It’s very simple to use. Let’s say someone offers you chocolate. “Would you like some chocolate?” And you say “Come again?” “Chocolate. Would you like some chocolate?” That’s it.
Here’s a very similar term: Say what? Same thing. Say what? It’s like you were asking “What did you say?” or asking that person to repeat what they said. So you simply say “Say what?” We could use the same example: Would you like some chocolate? “Say what?” Chocolate. Would you like some chocolate?
Now here’s another one, and this one’s a bit longer. “I didn’t catch that” and you can also say I didn’t get that. That just means, again, I didn’t hear you. Please repeat. So there you have it: come again, say what and I didn’t catch that, I didn’t get that.
If you watch lots of American movies and shows, you’ve no doubt come across the line “I didn’t catch your name“. That’s very common and that just means that person’s asking what your name is. Now, remember, it may be that you’re talking to a native speaker on the phone and they’re speaking a bit fast (as we often do when speaking our mother tongue) and you can’t understand them very well – not just a couple of words, but overall.

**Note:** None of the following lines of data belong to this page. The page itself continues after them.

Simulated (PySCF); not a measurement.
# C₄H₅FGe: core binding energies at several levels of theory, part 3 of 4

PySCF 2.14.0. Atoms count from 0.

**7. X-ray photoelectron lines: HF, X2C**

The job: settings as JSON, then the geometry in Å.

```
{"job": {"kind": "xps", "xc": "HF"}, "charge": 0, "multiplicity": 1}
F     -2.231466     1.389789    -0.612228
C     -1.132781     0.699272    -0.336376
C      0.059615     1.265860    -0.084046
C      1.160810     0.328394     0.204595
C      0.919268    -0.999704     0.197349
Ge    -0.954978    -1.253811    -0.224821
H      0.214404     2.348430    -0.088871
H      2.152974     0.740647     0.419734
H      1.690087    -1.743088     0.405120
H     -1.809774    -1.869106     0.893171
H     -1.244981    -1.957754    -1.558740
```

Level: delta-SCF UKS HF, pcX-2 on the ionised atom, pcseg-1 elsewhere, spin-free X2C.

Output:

In that case, you may want to ask that person to slow down, rather than saying “Come again? ” or “Say what?” all the time. For most situations, just say “Could you speak slower, please?” That’s the informal version, which uses the adjective “slower”. The more formal version, which correctly uses the adverb, is “Could you speak more slowly, please?”
Sometimes it is necessary to explicitly ask someone to slow down, since some people will just keep repeating what they said without realising that the problem is that they’re speaking too fast to be understood by someone whose native language isn’t English.